A meme currently popular on the internet features President Obama and Vice President Biden sharing a joke on the front steps of the White House.

“Our followers have no idea we handed Trump the right to indefinitely detain people without trial,” said Biden. “I know it’s hilarious,” says the (meme) President. “Got ’em!” concludes meme Biden.

And the use of the levers of federal and executive power Democrats have created for years against them by Trump and the Republican House and Senate is likely. A few days after the election, retiring Senator David Vitter suggested using the federal purse strings to regulate sanctuary cities that take a secessionist approach to immigration law:

The policy areas that could – or should – feel the pressure of a federal government expanded by President Obama, Senator Reid, and Congresswoman Pelosi but now controlled by President-elect Trump, are numerous.

A prime candidate is education policy.

This is potentially a contentious issue. Trump supporters include a healthy portion of people who have hated “common core,” Michelle Obama’s inedible school lunches, and other federal interventions in local schools. One of Trump’s rumored candidates for Secretary of Education, Stanford University academic Williamson Evers, is one of the chief critics of common core and other federal interventions in education.

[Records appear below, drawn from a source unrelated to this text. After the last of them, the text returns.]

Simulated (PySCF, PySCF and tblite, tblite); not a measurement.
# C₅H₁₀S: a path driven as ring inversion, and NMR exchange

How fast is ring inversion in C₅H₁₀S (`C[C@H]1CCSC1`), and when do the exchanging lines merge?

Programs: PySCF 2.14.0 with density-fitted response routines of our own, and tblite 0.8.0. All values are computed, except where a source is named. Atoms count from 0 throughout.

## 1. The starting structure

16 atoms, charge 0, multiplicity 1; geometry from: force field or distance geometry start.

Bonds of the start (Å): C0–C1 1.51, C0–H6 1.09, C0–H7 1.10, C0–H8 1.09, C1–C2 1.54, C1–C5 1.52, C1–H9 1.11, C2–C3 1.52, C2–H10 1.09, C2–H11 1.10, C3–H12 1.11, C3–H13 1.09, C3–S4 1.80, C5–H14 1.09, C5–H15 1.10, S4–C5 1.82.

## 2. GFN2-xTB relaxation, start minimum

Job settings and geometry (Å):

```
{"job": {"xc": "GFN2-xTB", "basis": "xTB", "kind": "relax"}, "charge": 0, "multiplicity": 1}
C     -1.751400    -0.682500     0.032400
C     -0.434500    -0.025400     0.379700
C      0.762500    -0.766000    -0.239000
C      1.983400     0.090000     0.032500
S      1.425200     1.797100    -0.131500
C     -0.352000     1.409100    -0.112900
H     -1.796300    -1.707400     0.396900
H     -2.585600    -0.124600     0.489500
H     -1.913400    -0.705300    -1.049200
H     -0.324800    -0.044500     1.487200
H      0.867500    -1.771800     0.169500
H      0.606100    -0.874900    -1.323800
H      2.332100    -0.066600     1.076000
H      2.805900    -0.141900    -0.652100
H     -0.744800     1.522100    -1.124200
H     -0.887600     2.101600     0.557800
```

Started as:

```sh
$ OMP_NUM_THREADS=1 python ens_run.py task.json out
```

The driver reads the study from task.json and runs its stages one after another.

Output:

But one issue stands out as a more fundamental, often described as a civil rights issue: school choice. And school choice was one policy Trump ran on, especially when campaigning in urban areas among minority voters trapped in failed traditional public school systems, with the President-elect proposing shifting $20 billion of the Department of Education’s budget into funding for local school voucher programs modeled on Washington, D.C.’s Opportunity Vouchers.

One of the dirty secrets of education in America is that American students receive separate and unequal educations.

In Washington, D.C., for example, where 45 percent of the students have left the city’s largely failed traditional public schools  – D.C. ranks last after the 50 states, with a 69 percent graduation rate – for charter schools (and to a lesser degree private schools using the Congressionally mandated Opportunity Scholars voucher program), a child receives a radically unequal amount of public funding depending on where they choose to go to school.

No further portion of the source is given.